Rising Above Doubts, Doubting the Rising, Moon Tonight

Into what sort of vessel can I pour my doubts? A life of charmed circumstances and a constant flow of love still cannot suppress the mind chatter of uncertainties…

I remove the fly masks from my horses tonight and watch the balloon-like rising of a silvered moon, nearly full, and wonder how I could ever entertain a doubt. But, I do. Once a day, on average, the thoughts of limitation or misdirection creep across my mind as welcome as thorns strewn along a path. I deny them. I banish them with new thoughts of gratitude and the assertion of my confidence. Next day… they return and laugh, no, fart, in my face with such disrespect and ulterior motives. Yet, I will prevail. They cannot bend me.

Perhaps our strength arises from such pestering of doubt – without something of this ilk to work ourselves away from, we might be slack and numb to the disruptions and ignore our lives into a lackluster existence instead of truly being. I feel the draw of sight setting low, of expectations beneath yesterday’s accomplishments. One can be dishonestly proud of oneself in this mode of functioning – or dis-functioning…

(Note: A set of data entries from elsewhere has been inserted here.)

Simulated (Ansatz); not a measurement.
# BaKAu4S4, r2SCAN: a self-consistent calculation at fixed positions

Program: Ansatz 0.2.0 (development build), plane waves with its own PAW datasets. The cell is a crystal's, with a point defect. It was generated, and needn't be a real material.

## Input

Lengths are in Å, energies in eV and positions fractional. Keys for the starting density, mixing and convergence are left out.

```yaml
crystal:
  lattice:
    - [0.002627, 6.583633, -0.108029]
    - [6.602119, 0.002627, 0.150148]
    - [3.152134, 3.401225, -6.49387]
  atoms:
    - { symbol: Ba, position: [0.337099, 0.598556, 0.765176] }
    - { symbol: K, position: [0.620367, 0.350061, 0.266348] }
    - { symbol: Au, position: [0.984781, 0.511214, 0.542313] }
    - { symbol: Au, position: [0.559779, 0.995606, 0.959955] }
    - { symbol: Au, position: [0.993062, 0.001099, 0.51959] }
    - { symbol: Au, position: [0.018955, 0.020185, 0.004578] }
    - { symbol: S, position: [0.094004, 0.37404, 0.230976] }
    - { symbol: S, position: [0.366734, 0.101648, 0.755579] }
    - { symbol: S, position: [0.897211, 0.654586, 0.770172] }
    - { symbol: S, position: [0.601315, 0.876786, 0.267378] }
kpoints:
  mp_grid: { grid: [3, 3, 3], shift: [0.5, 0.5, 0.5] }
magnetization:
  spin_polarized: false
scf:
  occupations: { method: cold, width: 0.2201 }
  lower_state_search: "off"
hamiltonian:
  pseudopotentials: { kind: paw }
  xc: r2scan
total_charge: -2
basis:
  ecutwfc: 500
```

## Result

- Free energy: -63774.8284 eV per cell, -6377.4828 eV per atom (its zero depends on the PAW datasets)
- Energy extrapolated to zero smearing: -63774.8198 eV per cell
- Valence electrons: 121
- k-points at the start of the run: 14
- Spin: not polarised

Instead, my doubts fuel the fire of decision and devotion. What I choose to embrace will not be discarded on a whim! The voices of disruption, even when they come from my own mouth and mind, have no power to circumvent dreams set into motion… the voices provide a counter energy to remind me of where I refuse to drift. Steady on. Deep breath.

Tonight is a night of lunar introspection. I have learned a lot from this mountain and this moon.